Day 2: Caching, CDNs, Why JWT Tokens Aren't Perfectly Safe, And More

Day 2: Caching, CDNs, and Why JWT Tokens Aren’t Perfectly Safe

Today I dove deep into how to scale applications beyond basic server setups. Here’s what I learned:

1. Why Caching Matters

Going to the database repeatedly is slow and operations-heavy. Caching stores recent/frequent data in a faster layer (memory) so we don’t need database operations again and again. It’s most useful for read-heavy operations—that’s where you save the most performance.

Cache Considerations

Don’t store cache in a single place: A single cache server creates a single point of failure. Deploy multiple cache servers across data centers.

Optimal expiry time: Too short means constantly reloading from database; too long means serving stale data. Balance based on how frequently your data changes.

Eviction policies when cache is full:

FIFO (First In First Out): Simplest—removes oldest entries
LRU (Least Recently Used): Most popular—removes data not accessed recently
LFU (Least Frequently Used): Removes data accessed least often overall

Read-through cache: Web server checks cache first—if data exists (cache hit), return immediately. If not (cache miss), query database, store result in cache, then return to client.

What are Memcached and Redis?

Memcached: Simple, fast, multithreaded caching for basic key-value storage (strings only). Best for straightforward caching with high throughput.

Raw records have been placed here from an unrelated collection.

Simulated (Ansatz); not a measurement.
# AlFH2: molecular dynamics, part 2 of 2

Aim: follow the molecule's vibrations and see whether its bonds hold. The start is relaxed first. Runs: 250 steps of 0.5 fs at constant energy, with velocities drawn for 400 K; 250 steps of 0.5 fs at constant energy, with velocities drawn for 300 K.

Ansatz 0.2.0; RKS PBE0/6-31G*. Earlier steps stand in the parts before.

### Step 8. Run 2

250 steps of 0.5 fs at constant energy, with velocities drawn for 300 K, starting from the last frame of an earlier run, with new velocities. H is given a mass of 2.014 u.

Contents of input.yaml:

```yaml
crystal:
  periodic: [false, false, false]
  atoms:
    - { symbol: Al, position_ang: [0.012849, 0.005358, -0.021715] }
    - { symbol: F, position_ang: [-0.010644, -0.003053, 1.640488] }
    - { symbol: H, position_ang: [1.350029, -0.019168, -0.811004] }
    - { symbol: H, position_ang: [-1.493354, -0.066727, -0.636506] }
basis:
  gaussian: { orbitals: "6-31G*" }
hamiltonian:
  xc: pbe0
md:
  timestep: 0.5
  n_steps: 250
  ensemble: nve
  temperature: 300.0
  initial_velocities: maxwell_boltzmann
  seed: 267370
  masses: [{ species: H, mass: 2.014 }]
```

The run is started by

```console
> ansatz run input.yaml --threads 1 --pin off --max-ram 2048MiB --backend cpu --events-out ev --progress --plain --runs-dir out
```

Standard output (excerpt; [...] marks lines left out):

Redis: Advanced caching supporting complex data structures (lists, sets, hashes), data persistence, replication, and clustering. It can function as both a cache and a database. Redis is the recommended choice for most applications because it does everything Memcached does and more.

Note: Memcached has nothing to do with memset() in C/C++—different things entirely! (Just in case it confused you like me)

2. Content Delivery Network (CDN)

CDN is a layer that intercepts requests for static assets (images, videos, CSS, JS files) before they reach your web server. It’s typically a third-party service (Cloudflare, Amazon CloudFront, Akamai) unless you’re Google or Amazon building your own.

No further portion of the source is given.